Mr. Paul Stavely, DAA’s New Well-Being Advisor: “I Kind of Turned Into the Person I Needed Back in High School”
By Océane Otayek, Staff Reporter, The Pawprint
During his three years at DAA he noticed that there was a gap because they really didn’t have a wellbeing advisor and he volunteered for it because it was always something he wanted to do in an unofficial sense. Although he volunteered for such an important job, he is also a film studies teacher. As imagined, having two roles that require full time and attention is very hard to manage but it isn’t his first time.

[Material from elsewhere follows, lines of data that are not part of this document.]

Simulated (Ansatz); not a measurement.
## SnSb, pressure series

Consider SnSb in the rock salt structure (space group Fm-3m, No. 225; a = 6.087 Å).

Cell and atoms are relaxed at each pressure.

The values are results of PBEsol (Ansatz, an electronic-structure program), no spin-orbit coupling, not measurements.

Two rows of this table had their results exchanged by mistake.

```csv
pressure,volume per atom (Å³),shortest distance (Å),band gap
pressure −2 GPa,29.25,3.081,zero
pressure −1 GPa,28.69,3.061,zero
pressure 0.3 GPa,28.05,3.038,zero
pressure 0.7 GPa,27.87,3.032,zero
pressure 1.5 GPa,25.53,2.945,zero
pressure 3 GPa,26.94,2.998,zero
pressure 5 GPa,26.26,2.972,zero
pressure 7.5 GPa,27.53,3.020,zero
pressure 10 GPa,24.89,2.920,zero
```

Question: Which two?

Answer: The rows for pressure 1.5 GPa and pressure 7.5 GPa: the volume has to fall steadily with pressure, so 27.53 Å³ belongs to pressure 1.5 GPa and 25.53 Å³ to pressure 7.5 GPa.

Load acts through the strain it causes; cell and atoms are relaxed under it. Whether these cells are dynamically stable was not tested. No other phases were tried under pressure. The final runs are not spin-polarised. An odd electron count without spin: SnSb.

He talked about how he was once a teenager, too, and how he always struggled with full uncertainty and a lack of confidence. He always wanted someone he could talk to, a teacher who genuinely cared, so he thought he should be that person. He struggled with his mental health his entire life and knew how difficult it is to deal with it, so he decided to become a wellbeing advisor to kind of fill that gap. In order to try and assist his kids, he first only read books about mental health. He then organized small groups in the schools where he taught. He never really intended to become a wellbeing advisor as a teenager, so helping people with their wellbeing was something he thought was interesting by mistake.
The reason it became his job as an unofficial thing was because he would like to continue in that field in his later career but he doesn’t really have any qualifications so he’s working on it as an extracurricular. He’s currently working on his master in mental health and psychology and he’d wish that one day in the future he would have the qualification to take on an official job at a school.